“Our smaller T-150 has been tested and operated for years by the UK MoD and US DoD,” said Malloy Aeronautics CEO Oriol Badia. “T-600 has gone from concept to operational demonstrator in record time for a vehicle in this payload class.”
Capable of vertical take-off and landing, electrically-powered quadcopter T-600 can carry 200kg and travel at up to 140km/h. Payload-dependent range is up to 80km.
“It is around the size of a small car and is designed to be disassembled for transportation,” said BAE. “During the exercise, the demonstrator released an inert Sting Ray anti-submarine torpedo during a flight mission at sea for the first time.”
This adds torpedo launching to last-mile re-supply and casualty evacuation roles already demonstrated, it added.
T-600 is a proof-of-concept pre-cursor to the planned T-650 (right) “which will offer reconfiguration capabilities applicable to military, commercial and humanitarian uses”, said BAE, carrying 300kg up to 30km, with a maximum range and speed the same as the T-600.

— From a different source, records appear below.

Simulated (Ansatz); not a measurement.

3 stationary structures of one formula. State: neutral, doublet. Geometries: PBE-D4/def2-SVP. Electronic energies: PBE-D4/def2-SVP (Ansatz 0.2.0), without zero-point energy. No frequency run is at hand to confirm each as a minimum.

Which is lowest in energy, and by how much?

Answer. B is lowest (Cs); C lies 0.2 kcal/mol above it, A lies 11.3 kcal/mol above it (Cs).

L3 Harris and General Dynamics UK were also partners in the demonstration.
The exercise, called Repmus (Robotic experimentation and prototyping with maritime un-crewed systems) involved 15 NATO countries as well as Ireland and Sweden. “It provided a safe and controlled area to test concepts, requirements and advancing technologies in respect of maritime un-crewed systems”, said BAE.